9.  Property and Risk

  1. Risk (including insurance responsibility) shall pass to the buyer on collection of the goods by the buyer or on delivery to the buyer or his agent or to a carrier for delivery to the buyer.
  2. Ownership of all goods sold by Wakefield Metals and any proceeds in respect of a disposition of the goods is retained by Wakefield Metals until full payment is received for all amounts owing in respect of all goods supplied.
  3. Until payment is made for the goods the buyer shall hold or deal with the goods and any proceeds of the goods as a fiduciary of Wakefield Metals and the buyer agrees to:
    • Enable the goods to be readily identifiable as the property of Wakefield Metals.
    • Maintain the goods so supplied in good order and condition and to return the goods immediately if called upon to do so by Wakefield Metals.
    • On a sale or other realisation of the goods the buyer shall identify and keep the proceeds of sale in a separate account.
  4. Where Wakefield Metals has reasonable cause to believe a Default Event has occurred then Wakefield Metals may at any time without notice, directly or by its agents or servants enter upon any land, premises or property where it believes such goods may be and, despite section 109 of the Act and in addition to the rights there under, remove the goods. If the goods are removed then:
    • The right of the buyer or any agent of the buyer to possession of any goods and right to sell or otherwise dispose of tho se goods shall immediately and without the necessity of any notice terminate; and
    • The buyer will reimburse, indemnify and hold harmless Wakefield Metals, its employees and agents in respect of any costs, expenses, loss or damage (including such to any third parties) in respect of the exercise or attempted
      exercise of Wakefield Metals’ remedies; and,
    • Wakefield Metals may cancel any or all contracts with the buyer and Wakefield Metals will not be liable to the buyer therefor; and,
    • All monies owing by the buyer to Wakefield Metals on any account whatsoever shall become immediately due and payable, and
    • The value of such goods seized shall be assessed as the lesser of current market value or the invoice value at the time of sale and may be subject to a restocking fee as for Return of Goods for Credit above.

10.  Errors or Omissions

Clerical errors or omissions, whether in computation or otherwise in any quotation acknowledgements or invoice, shall be subject to correction.

11.  Disputes

Any claim or dispute arising hereunder shall be subject to arbitration in accordance with the Arbitration Act 1996.

12.  Force Majeure

Wakefield Metals shall not be liable to the buyer for any loss or damage directly or indirectly arising out of or in connection with any delay in delivery of the goods, or failure to perform any term of this contract where such delay or failure is caused directly or indirectly by an act of God, fire, armed conflict, labour dispute, civil commotion, intervention of a government, inability to obtain labour, materials, facilities, accidents, interruptions of, or delay in transportation or any other cause beyond Wakefield Metals’ control.

13.  Compliance

The buyer shall be solely responsible for obtaining any necessary permits under and for compliance with all legislation, regulations, by-laws or rules having the force of law in
connection with the installation and operation of the goods.
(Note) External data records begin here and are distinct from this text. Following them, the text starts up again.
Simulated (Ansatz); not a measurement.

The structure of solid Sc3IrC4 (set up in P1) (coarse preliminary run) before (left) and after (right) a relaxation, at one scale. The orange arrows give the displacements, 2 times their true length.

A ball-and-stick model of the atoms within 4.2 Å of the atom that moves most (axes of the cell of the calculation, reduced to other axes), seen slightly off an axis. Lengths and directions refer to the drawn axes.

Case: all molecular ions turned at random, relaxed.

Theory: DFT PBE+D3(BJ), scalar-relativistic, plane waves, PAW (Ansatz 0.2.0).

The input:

14.  Change of Legal Entity

The buyer shall notify Wakefield Metals in writing of any change in legal entity of the buyer or change of name of the buyer and the buyer shall complete a new Credit Application form for the new legal entity if requested by Wakefield Metals.

15.  Change of Terms and Conditions

Wakefield Metals has the right to unilaterally change these Terms and Conditions by 7 days’ notice in writing to the buyer.

16.  Orders and Credit

Wakefield Metals reserves the right not to accept an order placed by the buyer, and to change the buyer’s credit limit, decline credit or close the account.

17.  Security Agreement and the Act

  1. The buyer agrees the terms of clause 9 above constitute a security interest in the goods and their proceeds for the purposes of the Act.
  2. The buyer shall promptly execute any document and provide any information required from time to time by Wakefield Metals to enable them to take a perfected security interest in the goods and their proceeds in priority to all other secured parties.
  3. The buyer shall meet all costs Wakefield Metals incur in filing a financing statement or financing change statement under the Act in relation to goods supplied under these Terms and Conditions.
  4. The parties agree that nothing in sections 114(1)(a), 133 and 134 of the Act shall apply to these Terms and Conditions.
  5. The buyer waives its rights as a debtor under section 120(2), 121, 125, 126, 127, 129, 131, and 132 of the Act.
  6. The buyer waives its right to receive a verification statement confirming registration of a financing statement or a financing change statement relating to a security interest created by this document.

18.  Proper Law

The contract and these conditions of sale shall be governed by New Zealand Law.